One of the central arguments to my lawsuit against the state’s unconstitutional circulator registry and badging (SD Voice v. Noem II, heard last Monday by U.S. District Judge Charles Kornmann here in Aberdeen) is that the new law, scheduled to take effect next July, subjects South Dakotans who carry collect signatures for initiatives and referenda to harassment by opponents of their ballot questions. To testify to the reality of this harassment, we brought Miller Cannizzaro to the stand to talk about the harassment he faced while carrying petitions in Rapid City in 2015.

Cannizzaro helped circulate what became Initiated Measure 22, the 36% rate cap on payday lenders. Cannizzaro was a valuable circulator: working the sidewalks in downtown Rapid City, Cannizzaro said he was able to get a hundred signatures a day. That success made Cannizzaro a target for the professional political operatives brought into the state by the payday lending industry to stop the rate cap. Cannizzaro testified that employees of Encore Political Services began following him around Rapid City on September 8, 2015. As many as five “blockers” (that’s the professional term used in the petition business) would surround Cannizzaro and disrupt his efforts to speak with voters on the streets. They would shout over him, reach around him to place their own petition clipboards over his, and physically obstruct voters from approaching him.

Cannizzaro is not a big guy: he told Judge Kornmann that he’s 5’4″ and at the time weighed 125 pounds. (He’s bulked up a little since then working as an EMT in Wall.) Cannizzaro said the blockers were all bigger than him in at least one dimension, including one short guy who was “built like an ox” and another dude who was 6’6″. Cannizzaro said he felt “like a deer in a pack of wolves.” When Cannizzaro would sensibly leave the scene and try to find a different place to circulate, the blockers would track him down and surround him again within a few minutes. This constant harassment dropped Cannizzaro’s productivity from 100 signatures a day to no more than ten.

Cannizzaro said the blockers openly bragged about their work to him. They said they got paid a bonus for blocking him. They showed him the photos of him that were distributed among the blocking crew to help identify him on the street. Their job was to find and block Cannizzaro anytime he went out in public. Cannizzaro testified that the blockers showed up even when he went to the grocery store.

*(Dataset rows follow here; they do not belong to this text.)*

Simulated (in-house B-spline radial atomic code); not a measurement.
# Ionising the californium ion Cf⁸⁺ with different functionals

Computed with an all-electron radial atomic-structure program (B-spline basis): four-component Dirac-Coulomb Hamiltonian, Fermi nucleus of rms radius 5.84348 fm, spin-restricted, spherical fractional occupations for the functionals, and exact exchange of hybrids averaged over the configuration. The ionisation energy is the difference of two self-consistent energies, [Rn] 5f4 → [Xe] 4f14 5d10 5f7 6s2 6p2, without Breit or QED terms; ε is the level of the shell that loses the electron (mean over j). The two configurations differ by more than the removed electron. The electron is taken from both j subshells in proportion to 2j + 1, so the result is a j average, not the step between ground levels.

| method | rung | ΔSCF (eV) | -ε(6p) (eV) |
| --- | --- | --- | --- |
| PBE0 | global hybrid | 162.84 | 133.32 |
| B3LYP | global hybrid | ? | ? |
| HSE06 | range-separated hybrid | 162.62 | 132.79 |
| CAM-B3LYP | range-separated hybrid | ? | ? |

The harassment included lies about Cannizzaro’s work: the blockers would shout at potential signers that Cannizzaro worked for big banks (recall that the 36% rate cap was sponsored by a pastor and a coffee-shop owner and had a campaign budget far smaller than the millions of dollars payday lenders spent trying to disrupt the campaign). Cannizzaro also said the blockers would misrepresent their own petition (the fake 18% rate cap proposed by the payday lenders to confuse the voters and save their predatory industry) and brag about their own signature counts. Beyond the substance of the petitions, the blockers harassed Cannizzaro with homophobic comments, calling him a “faggot” and other slurs.

The blockers usually wore the purple t-shirts of another initiative campaign, the Marsy’s Law petition drive led by South Dakota Republican operative Jason Glodt. Cannizzaro said the blockers worked for both campaigns, and their purple shirts made them easy to spot. Cannizzaro said he became “terrified” of purple at the time and was on edge any time he spotted the distinctive purple shirts on the street. Cannizzaro also found a photo online of one of the blockers pointing firearms at the camera.

Cannizzaro felt so threatened that he purchased and carried a firearm during the remainder of the 2015 petition drive. He said he no longer owns that weapon. He sold it when he moved: “I didn’t think I would need it in Detroit.”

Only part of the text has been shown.